Development Projects - Opinion Request

This is an extremely general question, and it’s pretty much completely opinions only, so bear with me.

An acquaintance and I, who have worked on development projects in the past, are looking for something to dig into together. Here are our potential goals, although we haven’t ironed anything out.

  • Something fun to work on together, since we’re friends but have very limited time to spend doing much.
  • Something that will better us as developers
  • Something that might make money

We’ve worked on developing many ideas in the past, but only ever really worked on one - a text based browser game in the vein of Star Kingdoms or Ogame or the like. We had one developed to a rough pre-alpha state, and then stopped.

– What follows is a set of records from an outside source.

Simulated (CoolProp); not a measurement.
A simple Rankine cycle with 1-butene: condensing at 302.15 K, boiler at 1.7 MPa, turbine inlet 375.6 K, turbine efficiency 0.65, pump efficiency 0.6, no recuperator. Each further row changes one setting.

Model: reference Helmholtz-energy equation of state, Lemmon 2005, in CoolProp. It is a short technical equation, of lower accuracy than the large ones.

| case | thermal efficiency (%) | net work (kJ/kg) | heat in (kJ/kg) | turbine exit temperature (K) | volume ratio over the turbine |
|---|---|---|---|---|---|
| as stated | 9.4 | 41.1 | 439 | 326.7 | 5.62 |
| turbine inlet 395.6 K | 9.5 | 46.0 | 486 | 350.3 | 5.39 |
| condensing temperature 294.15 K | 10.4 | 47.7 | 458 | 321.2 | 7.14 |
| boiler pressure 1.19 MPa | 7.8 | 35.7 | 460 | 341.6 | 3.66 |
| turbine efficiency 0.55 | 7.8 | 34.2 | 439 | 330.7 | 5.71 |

So, here are our ideas for new projects:

  • A text based browser game. We’re familiar with the genre, we’ve done work in this field before, and have a million ideas. However, I can’t see this ending up lucrative, and I really can’t see it being successful - the market is so very niche and dying off.
  • A task manager. There are far too many of these out there but I’ve never met one that I liked 100%. It’s an area in which I have lots of expertise, but my friend doesn’t. (Use of task managers, experience using a variety of them).
  • A job/career search site. This field seems to be monopolized by a few big names. It’s probably the most lucrative potentially, and the most useful to other people, but possibly the most boring.

We’re both PHP devs. He’s a bit better at PHP than I am, I’m a bit better with frontend. Neither of us has any experience with Angular or Node to speak of but we’ve considered a MEAN stack for this, or just a PHP site with loads of AJAX. Depends on the project probably.

Anyway… any suggestions for other project types? Any advice on how to spend this nugget of free time we’re trying to cordon off? Any technologies that we should really focus on using this opportunity to learn? I know it’s a vague question, just looking for some brainstorming ideas or advice from other programmers on the most useful languages or scripts or frameworks they use.

Have you considered Rails? I know a lot of PHP devs that used a personal project to learn it and have never looked back.

Sounds scary -_-

We hadn’t really considered it, but I’ve always been interested, just never had the reason to pick it up. Maybe we will…

It does a bit, but you’re in the right place for support.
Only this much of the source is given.